Me: In the UK, the high-power transmitters are all horizontally polarised and smaller relays are generally vertically polarised.

Polarisation is not dictated by whether the transmitter is a "main" one, but more how it fits in with other transmitters that are co-channel.

Transmitters that are of the power output of Whitehawk are generally vertically polarised.

The gain of an aerial is relative to its directivity. The more it is focused into a narrower beam, the greater its directivity and gain. Removing the reflector reduces its forward gain. And its "rear" gain isn't going to be great because there are no elements in front of the dipole, let along a reflector at the "front" of the aerial.

What is it you are trying to do. Are you looking to have available the other regional channels?

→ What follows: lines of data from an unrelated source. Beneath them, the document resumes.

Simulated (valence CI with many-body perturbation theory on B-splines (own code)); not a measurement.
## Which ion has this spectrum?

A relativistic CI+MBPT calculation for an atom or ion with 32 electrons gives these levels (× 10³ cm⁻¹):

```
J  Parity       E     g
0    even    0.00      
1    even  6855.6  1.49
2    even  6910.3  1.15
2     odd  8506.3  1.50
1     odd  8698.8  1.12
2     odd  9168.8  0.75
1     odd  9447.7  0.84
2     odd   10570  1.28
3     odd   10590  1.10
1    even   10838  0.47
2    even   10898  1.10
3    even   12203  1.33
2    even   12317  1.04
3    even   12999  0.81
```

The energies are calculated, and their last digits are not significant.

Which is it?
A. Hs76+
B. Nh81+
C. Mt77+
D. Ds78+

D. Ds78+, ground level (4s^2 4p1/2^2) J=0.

The three "main" transmitters are:

- Heathfield with BBC One South East and ITV Meridian East.

- Whitehawk with BBC One South East and ITV Meridian South.

- Rowridge with BBC One South and ITV Meridian South.

So Whitehawk has the same BBC One as Heathfield and the same ITV as Rowridge.

If you can receive from Heathfield and Whitehawk, you won't be able to diplex two aerials because the channels used by each transmitter don't allow it.

Saltdean is a relay of Whitehawk, but that can't be diplexed with a Heathfield aerial either. Newhaven is a relay of Heathfield, but that can't be diplexed with a Whitehawk aerial. The reason being that all these transmitters use C/D channels.

If you can receive from Rowridge then its channels can be diplexed with one of the C/D transmitters. Diplexing it with Heathfield or Newhaven will give you ITV Meridian South, just as with Whitehawk.

One thing it might depend on is how well you can receive the COM channels from Rowridge. If you can't get them, or they are unreliable, but Heathfield's COMs are better then you are likely to prefer Heathfield as to one of your two transmitters. In which case you may use Heathfield and Rowridge.

Be aware that channels 31 to 37 "may" (depending on if the powers that be can make up their mind for long enough that it comes to fruition) come into service from the larger main transmitters, which may include Rowridge but not Heathfield:

Ten more HD channels on two new Freeview HD multiplexes on air from 2014-18 | Freeview news | ukfree.tv - 10 years of independent, free digital TV advice

For that reason, a C38 will probably be best. That will allow you to pick up 31 to 36 (and 37 to a degree) from Rowridge.

For Rowridge you need your aerial vertical. It is Group A, so a Group A yagi is best - don't use a wideband yagi!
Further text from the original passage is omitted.